Former Dayton cheerleader Carol Sue Gallagher was caught off guard when a family member forwarded a picture of her displaying unbridled joy during the 1967 NCAA tournament finals.
She had some old newspapers clips that contained shots of the cheerleaders when the Flyers took on mighty UCLA, but this was different. She wondered who took it and why it surfaced online after 50 years. What really threw her, though, was that the photo was in vivid color.
"I had never before seen myself in color before when I was a cheerleader. It took me a minute. I thought, Is that really me?" she said.
It was. The Sports Illustrated Vault tweeted a picture her practically spilling out on the court during the game in Louisville. She contacted the magazine to see if she could get a higher-quality version of the shot and learned there was another one taken at that game. The editor sent it to her, and, after chatting, decided Gallagher was worthy of a story.
The picture and article appear in Sports Illustrated on newsstands now, taking up a half-page in the Major-League Baseball preview edition.

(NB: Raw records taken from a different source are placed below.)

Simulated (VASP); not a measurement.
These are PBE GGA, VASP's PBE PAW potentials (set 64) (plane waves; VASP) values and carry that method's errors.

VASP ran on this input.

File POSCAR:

But the 70-year-old grandmother would have changed one thing about the SI package. She liked the picture of her and the squad that didn't get used much better.
"I was four or five feet in the air," she said with a laugh. "I was doing complete jump-splits in the air. I can't believe I could do that."
Her friends where she now lives in Weeki Wachee, Fla., jokingly ask her if she can still do that maneuver.
"You'd have to have an ambulance standing by!"
Carol Sue Hengesbach, as she was known then, was a cheerleader for just one season. She graduated from UD with a two-year associate degree in 1967 and then married and moved away.
But the memories of that magical tourney run haven't faded.
"By the time the final game came around, we were all walking on air," she said. "I'm sure the players would tell you the same thing. It was such a Cinderella journey."
Every game was tight on the way to the Final Four. The Flyers blew out North Carolina, 76-62, in the semifinals before falling to UCLA and Lew Alcindor, 79-64, in the championship game.
Afterward, she had an impromptu meeting with the Bruins' star player who later changed his name to Kareem Abdul-Jabbar.
"I went back to the hotel, and UCLA was staying there, too," Gallagher said. "I went through the lobby, and the UCLA players were standing around. They said, 'There's a Dayton cheerleader.'
"I guess I looked scared or something. He said, 'Leave the girl alone.' He escorted me through the lobby and up the elevator, and he took me to my floor. I thanked him. He was just being protective, I think. He was very, very nice. I just remember he was also very quiet but very polite to people who walked up to him and asked, 'How tall are you?' and that kind of thing."
Even in defeat, the enthusiasm over what the Flyers accomplished didn't wane.
"One thing I do remember about the game was the arena was just electric with support for Dayton," Gallagher said. "Everybody that was still there from Houston (which lost to UCLA in the semis) and North Carolina were rooting for the underdog. It was extremely fun."
Never has a school felt so proud over finishing second.
"We spent the whole evening, outside around town, saying, 'We're No. 2!' and holding our fingers up," she said.
Gallagher works with current husband Otteau Christiansen in corporate video production and has followed the Flyers from afar. And when he asked what she wanted for her 70
th birthday, she chose to go to her first Dayton game in a half-century.
They were in the UD Arena stands when the Flyers beat VCU for the Atlantic 10 title on March 1. And she saw some old faces. Coach Don Donoher and the '67 team were honored that night for the 50
th anniversary of their achievement.
Gallagher was impressed with the cheerleaders, who are much more like gymnasts today. She posed with the squad for a picture afterward.
She also was in awe of the sellout crowd of 13,455. The Flyers had a rabid following at the Fieldhouse when she was in school, but the fan base has grown considerably.
"I wish I could have cheered there because of how wonderful the arena was. I heard about it all this time, and it was everything it was cracked up to be. It was a great place to watch basketball," she said.
"The crowd and the band and the bandleader were everything I hoped it would be. As my husband put it, it's not often that an event lives up to your expectations or surpasses them, but this one did."